“We reject pedestals, queenhood, and walking ten paces behind. To be recognized as human, levelly human, is enough.”
The Combahee River Collective Statement
Last week I found myself at the BFI Southbank watching the preview of George Amponsah’s The Hard Stop, a documentary following the lives of Kurtis and Marcus, two close friends of Mark Duggan, as they deal with life after the 2011 riots and their search for justice for Duggan’s death. Aptly timed following the recent series of Black Lives Matter protests across London, the film was a necessary reminder of how pertinent the issue of police brutality in black British communities is today.
‘The hard stop’ is the name given to the police procedure which was used to capture Mark Duggan, whose death at the hands of the police sparked nationwide riots back in 2011. Drinking in the intensely moving emotional journey depicted in the film, I marvelled at Amponsah’s success in humanising and returning dignity to a person who was previously branded a gang member and thug by the media.
Following Marcus through court battles as he is charged with inciting the riots, we are not molly-coddled into believing him to be the perfect victim but rather shown a man whose grief and rage had a severe effect on him. Yes, that was him on CCTV trying to destroy a police car and yes, that was also him trying to save a chicken shop by getting rioters out of it. Similarly, there is no filter applied to the picture of Kurtis. Unrelentingly passionate that justice must be served for Mark’s death, we watch Kurtis get on with the daily grind, trying to escape unemployment so that his kids can enjoy Christmas and dealing with the strain of a long distance relationship.
It seems patronising to have to spell out the point: these men are human beings with a full range of emotions, individual characters and complexities, just like their friend who was taken from them by police. Although the film focuses the characters of Marcus and Kurtis, it succeeds in paying homage and recognition to a whole community as well as to Duggan himself. Whilst it may seem patronising to so carefully indicate the humanity of a black man, in 2016 people still need convincing that black lives matter and The Hard Stop makes this point perfectly.
Documenting the 2013 inquest into the death of Mark Duggan the film also raises a broad spectrum of questions about the justice system and the historical relationship between black communities and the police. Contributions from Stafford Scott and Mark’s mother, Pam Duggan remind us that there is nothing new about police violence. In 1985 the death of Cynthia Jarrett sparked riots on the same Broadwater Farm Estate from which Mark Duggan hails. During those riots PC Blakelock was killed; the identity of his killers remains unknown. His death is largely credited for the sour relations between the police and the Broadwater Farm community, begging the question over 30 years later: can there ever be peace?
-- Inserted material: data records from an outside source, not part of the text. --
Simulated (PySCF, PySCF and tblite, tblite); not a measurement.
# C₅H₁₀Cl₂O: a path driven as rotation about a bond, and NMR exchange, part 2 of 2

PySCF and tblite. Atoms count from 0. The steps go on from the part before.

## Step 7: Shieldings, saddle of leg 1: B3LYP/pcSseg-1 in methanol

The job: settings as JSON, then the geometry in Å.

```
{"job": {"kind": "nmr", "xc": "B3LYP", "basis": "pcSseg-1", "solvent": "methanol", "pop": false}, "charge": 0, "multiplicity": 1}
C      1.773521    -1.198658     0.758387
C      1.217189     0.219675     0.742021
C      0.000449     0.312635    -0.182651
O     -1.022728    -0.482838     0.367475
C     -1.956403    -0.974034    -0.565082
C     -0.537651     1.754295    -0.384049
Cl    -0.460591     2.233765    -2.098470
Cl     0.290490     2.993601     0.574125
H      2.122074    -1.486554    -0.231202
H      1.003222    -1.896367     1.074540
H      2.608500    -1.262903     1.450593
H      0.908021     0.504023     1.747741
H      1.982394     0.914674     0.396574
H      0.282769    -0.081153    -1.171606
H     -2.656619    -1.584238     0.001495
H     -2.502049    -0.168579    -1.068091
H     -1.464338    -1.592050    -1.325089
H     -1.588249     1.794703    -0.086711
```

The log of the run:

The effects of heavy-handed policing, routine harassment to remind you that you are powerless, that you are nothing, that you can do nothing about police violation, are evident throughout the film. Both Marcus and Kurtis express their discomfort, resentment or outright disgust when forced to deal with members of the police force. During the Q + A which followed the preview Marcus affirms that fear and hostility towards the police is something that will never go away.
Of course, this isn’t about one grudge between one police department and one estate, police brutality and institutional racism operate in far more insidious ways than bobbies on the beat throwing their weight around. When Mark’s death was ruled as lawful in 2013 the verdict spoke volumes: the fear of a police officer means more to the law than the life of a father, a son, a partner, a black man. Adam Elliott-Cooper of StopWatchUK who chaired Q + A recalled the reaction of a police officer asked to reflect on what went wrong the day Duggan died; “wrong?” he queried, seemingly unable to accept that a different outcome would have been preferred, that it is worth considering how not to kill the innocent next time.
The Hard Stop also presents a powerful portrayal of the lengths to which unheard voices will go to make their pain known. The causes of the widespread riots in 2011 are multifaceted but the results were clear: whilst composed vigils vied for media attention, £200 000million of property damage later, everyone wanted to know who this Mark Duggan character was.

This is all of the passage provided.